'This is crazy': How an 'esoteric' project by German university professors is using novels to predict the next war
In 2017 in the town of Tübingen, Germany, three university professors came up with Project Cassandra — an initiative that proposed using fiction novels to study political situations. The idea seemed unusual, to say the least, but Project Cassandra went ahead as planned. And journalist Philip Oltermann, writing about Project Cassandra in an article published by The Guardian on June 26, notes that in fact, some fiction novels have predicted the types of things that actually happened in real life.
"The idea that novelists are modern-day Cassandras — 'speaking always truths, never grasped as true' — may sound positively esoteric," Oltermann explains. "There are tons of listicles on the internet hailing books that predicted events before their time, but most of these are accidental acts of clairvoyance by sci-fi writers describing futuristic technological equipment."
Oltermann goes on to cite examples of fiction novels that predicted actual events.
The journalist notes, "In 1914's 'The World Set Free,' HG Wells wrote about atomic bombs whose radioactive elements contaminate battlefields — three decades before Hiroshima and Nagasaki. British author John Brunner's 'Stand On Zanzibar' from 1968 imagined Europe's states forming a collective union, China's rise as a global power, the economic decline of Detroit and the inauguration of a 'President Obomi.' And, naturally, there is George Orwell's '1984,' in which a one-party state uses 'telescreens' to identify people from their expressions and heart rate — written more than half a century before the NSA's Prism surveillance program and China using facial recognition software to track its citizens."
Similarly, the 1973 science fiction film "Soylent Green" (starring Charlton Heston and Edward G. Robinson) predicted that in the year 2022, abusing the world with pollution and fossil fuels would have dire environmental, economic and political consequences — and with 2022 only a year away, climate change is showing that "Soylent Green" wasn't so far-fetched. Spoiler alert: Soylent Green is made of people.
Jürgen Wertheimer, one of the German literary scholars involved in Project Cassandra, told The Guardian, "Writers represent reality in such a way that their readers can instantly visualize a world and recognize themselves inside it. They operate on a plane that is both objective and subjective, creating inventories of the emotional interiors of individual lives throughout history."
According to Oltermann, the Cassandra Project's "dry run was to demonstrate how the war in Kosovo and the rise of Boko Haram could have been predicted through the study of literary texts."
And as "esoteric" as the Cassandra Project seemed when it started, Oltermann observes, the German Defense Ministry has provided funding for it.

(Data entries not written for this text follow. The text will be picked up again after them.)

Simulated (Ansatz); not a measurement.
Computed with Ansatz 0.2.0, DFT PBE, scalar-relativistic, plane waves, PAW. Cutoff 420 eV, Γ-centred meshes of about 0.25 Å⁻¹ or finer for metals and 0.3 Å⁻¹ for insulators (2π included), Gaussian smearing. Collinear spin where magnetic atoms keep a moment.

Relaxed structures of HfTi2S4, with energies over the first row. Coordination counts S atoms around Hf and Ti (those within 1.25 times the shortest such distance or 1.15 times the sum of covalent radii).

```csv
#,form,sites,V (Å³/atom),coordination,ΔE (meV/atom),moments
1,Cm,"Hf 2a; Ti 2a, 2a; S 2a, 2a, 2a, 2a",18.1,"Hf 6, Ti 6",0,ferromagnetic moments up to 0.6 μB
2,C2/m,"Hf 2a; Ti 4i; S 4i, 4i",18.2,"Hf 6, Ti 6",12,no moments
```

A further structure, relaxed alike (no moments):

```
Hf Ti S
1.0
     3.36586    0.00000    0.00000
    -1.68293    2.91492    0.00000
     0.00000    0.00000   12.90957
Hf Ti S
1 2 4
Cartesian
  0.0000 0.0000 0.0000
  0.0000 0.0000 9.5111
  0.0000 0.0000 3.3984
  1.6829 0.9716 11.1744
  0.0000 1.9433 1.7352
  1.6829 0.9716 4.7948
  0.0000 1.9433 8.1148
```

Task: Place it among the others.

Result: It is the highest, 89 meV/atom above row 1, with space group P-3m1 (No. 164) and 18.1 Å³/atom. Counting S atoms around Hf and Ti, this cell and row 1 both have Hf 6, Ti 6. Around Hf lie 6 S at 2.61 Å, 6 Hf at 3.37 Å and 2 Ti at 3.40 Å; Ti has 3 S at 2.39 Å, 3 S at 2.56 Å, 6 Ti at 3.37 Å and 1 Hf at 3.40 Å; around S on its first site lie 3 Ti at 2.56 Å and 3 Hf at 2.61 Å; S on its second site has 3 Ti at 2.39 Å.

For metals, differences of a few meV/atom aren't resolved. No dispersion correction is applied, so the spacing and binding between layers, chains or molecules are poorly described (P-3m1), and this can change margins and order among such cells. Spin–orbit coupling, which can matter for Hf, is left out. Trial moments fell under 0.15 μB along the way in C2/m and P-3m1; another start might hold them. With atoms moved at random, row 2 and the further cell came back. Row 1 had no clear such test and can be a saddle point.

"The German Defense Ministry decided to extend Project Cassandra's funding by two years," Oltermann notes. "It wanted Wertheimer's team to develop a method for converting literary insights into hard facts that could be used by military strategists or operatives: 'emotional maps' of crisis regions, especially in Africa and the Middle East, that measured 'the rise of violent language in chronological order.'"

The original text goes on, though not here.